Single reviewsThe Other Side Reviews

Dead Heroes – Witch Doctor (2025)

Veteran musicians Harry Young (Solcura) and Zoot Hill Valler (DELTORERS), together as Dead Heroes, aren’t interested in a perfect image. On their first offering as a duo, ‘Witch Doctor’, they want you to know that they don’t have it all together. And from that space, they create. Young begins immediately in a weary, contemptuous delivery, over a deep-hitting drum beat and urgent rhythm. The chords are dreary, and together with Young, who sounds spent, singing, “Drugs to keep me underneath/ Drowning me right in their grief”, ‘Witch Doctor’ is a brooding piece.

When the hook arrives, the rhythm continues, and melancholic guitar melodies surface like intrusive memories. Along with the melodies, an additional chorus of “hoos” and prickly strings creates another atmosphere of horror while accentuating Young’s helplessness. These additions add a layer, morphing the song into a warning from a gloomy jam. When Young sings, sounding like a scary story orator, “My witch doctor says he knows everything/ But what do I know/ They left me for dead, and now I’m alone”, these chilling additions give the single its dread-filled aura.

When the song suddenly drops into powerful chords, booming drums and Young unleashing his pain, combined with that steady rhythm, the song opens up. With the lines, Over and over, never again, oh no/ Sense is leaving me without a hope/ Gotta find another home”, ‘Witch Doctor’s warning finds a tangible example as it barrels down into Young’s inner life. The simplicity of the music is a perfect match.

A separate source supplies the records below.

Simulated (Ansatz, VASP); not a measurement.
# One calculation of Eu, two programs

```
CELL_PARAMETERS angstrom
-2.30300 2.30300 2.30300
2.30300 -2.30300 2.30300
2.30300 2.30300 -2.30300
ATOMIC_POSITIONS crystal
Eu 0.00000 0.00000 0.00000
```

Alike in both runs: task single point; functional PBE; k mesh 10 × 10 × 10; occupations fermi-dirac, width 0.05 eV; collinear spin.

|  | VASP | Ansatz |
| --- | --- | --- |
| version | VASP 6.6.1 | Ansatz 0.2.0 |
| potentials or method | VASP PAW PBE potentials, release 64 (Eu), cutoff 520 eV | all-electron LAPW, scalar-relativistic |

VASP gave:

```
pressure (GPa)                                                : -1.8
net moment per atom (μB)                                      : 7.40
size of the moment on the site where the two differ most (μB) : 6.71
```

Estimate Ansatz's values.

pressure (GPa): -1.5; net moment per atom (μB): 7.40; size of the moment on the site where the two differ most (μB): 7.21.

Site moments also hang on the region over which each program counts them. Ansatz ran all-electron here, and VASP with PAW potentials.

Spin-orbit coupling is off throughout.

Intimacy is crucial. The sorrow in Young’s images also gives the song its eeriness. Some lyrics fall flat and lose their shock, mostly when Young preaches. Intimacy would be optimal in the hook as well. Conjuring a stereotype historically used to demean, to show the creepiness of being lost, felt uninspired. The band’s power comes from conveying, concretely, the disturbing experience of being spiritually directionless and alienated. To live in that state, in a world where people are becoming increasingly self-obsessed, for Dead Heroes, seems to be the future and a scary one. At the end of the song, there exists a key to empowerment: staying alive.